It’s that time again – the academic year is starting. If you’re a returning student, that means it’s back to the grind. Prepare for those sleepless nights spent finishing that essay that’s due at 9am, those caffeine-fuelled all-nighters spent studying for exams and the painful regrets as you wake up the next morning having had one too many the night before.
Or if you’re just starting university, you have all of this and more to look forward to! But seriously, university is meant to be some of the best years of your adult life, but when you’re not spending your time partying hard, socialising with friends or out on the town, you’ll be learning, studying and working hard to get your degree. And honestly, we all want to do our best at everything we do, especially in our chosen subjects that will help us achieve our long-term goals in life – so, how can we best achieve this?
Well, having recently graduated from university myself, I am here for you, outlining exactly how to be successful at university… but it’s down to you to do it.

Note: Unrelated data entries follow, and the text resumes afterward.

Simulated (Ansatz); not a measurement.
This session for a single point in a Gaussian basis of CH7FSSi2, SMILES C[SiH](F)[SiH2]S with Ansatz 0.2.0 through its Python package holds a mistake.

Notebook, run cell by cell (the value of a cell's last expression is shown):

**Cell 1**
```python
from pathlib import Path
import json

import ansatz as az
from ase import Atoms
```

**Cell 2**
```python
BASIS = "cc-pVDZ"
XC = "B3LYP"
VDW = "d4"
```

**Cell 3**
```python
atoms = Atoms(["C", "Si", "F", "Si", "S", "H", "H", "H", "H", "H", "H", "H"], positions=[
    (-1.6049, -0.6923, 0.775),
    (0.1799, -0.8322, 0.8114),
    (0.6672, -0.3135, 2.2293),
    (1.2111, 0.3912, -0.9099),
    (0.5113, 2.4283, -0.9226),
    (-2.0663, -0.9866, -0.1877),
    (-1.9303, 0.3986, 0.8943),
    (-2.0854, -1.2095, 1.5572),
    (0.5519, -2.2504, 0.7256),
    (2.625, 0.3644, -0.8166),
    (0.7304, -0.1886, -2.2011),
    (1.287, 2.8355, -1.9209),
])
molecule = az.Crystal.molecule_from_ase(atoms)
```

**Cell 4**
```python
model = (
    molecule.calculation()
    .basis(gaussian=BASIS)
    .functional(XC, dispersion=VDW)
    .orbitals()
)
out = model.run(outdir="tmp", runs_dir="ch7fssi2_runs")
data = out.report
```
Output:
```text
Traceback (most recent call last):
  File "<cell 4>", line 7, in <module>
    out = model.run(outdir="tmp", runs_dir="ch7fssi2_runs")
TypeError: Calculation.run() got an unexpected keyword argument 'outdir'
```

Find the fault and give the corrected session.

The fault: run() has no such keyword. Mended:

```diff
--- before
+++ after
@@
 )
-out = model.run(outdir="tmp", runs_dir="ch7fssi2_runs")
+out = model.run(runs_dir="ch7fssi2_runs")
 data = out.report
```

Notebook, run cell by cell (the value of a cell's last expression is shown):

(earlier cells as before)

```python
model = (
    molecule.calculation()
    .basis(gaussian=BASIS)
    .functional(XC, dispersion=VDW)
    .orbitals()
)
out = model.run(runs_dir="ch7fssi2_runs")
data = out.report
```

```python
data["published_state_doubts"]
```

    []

Don’t leave it till the last minute
So much easier said than done, but I promise you it makes a world of difference. There’s nothing worse than having an essay or piece of coursework due the next day and having no idea where to even start with it. Believe me, I’ve been there, done that, got the t-shirt, and it’s the worst. Save yourself the stress (and a pretty shoddy assignment at the end of it) and chip away at your assignments over time.
Half of the battle is familiarising yourself with the assignment, understanding the question and what is expected; not to mention the research you’ll need to do before you actually start writing. Often, we forget or underestimate these factors and we end up putting ourselves in the compromised position of not having enough time to write a decent piece of work. Give yourself at least a fortnight so you have plenty of time to slowly, but surely, chip away at your assignments; this will give you the breathing space you need to complete your work to the best of your abilities with plenty of time to spare and saving you a shedload of stress. Trust me, you’ll thank me later.
Attend your lectures
You’re probably thinking, “She’s got to be joking… surely she can’t actually think we’re not going to attend our lectures, is that not what I’m paying an arm and a leg in tuition fees for!?” It may seem like this is the most obvious trick in the book, but missing lectures is such an easy habit to start, and such a difficult one to break.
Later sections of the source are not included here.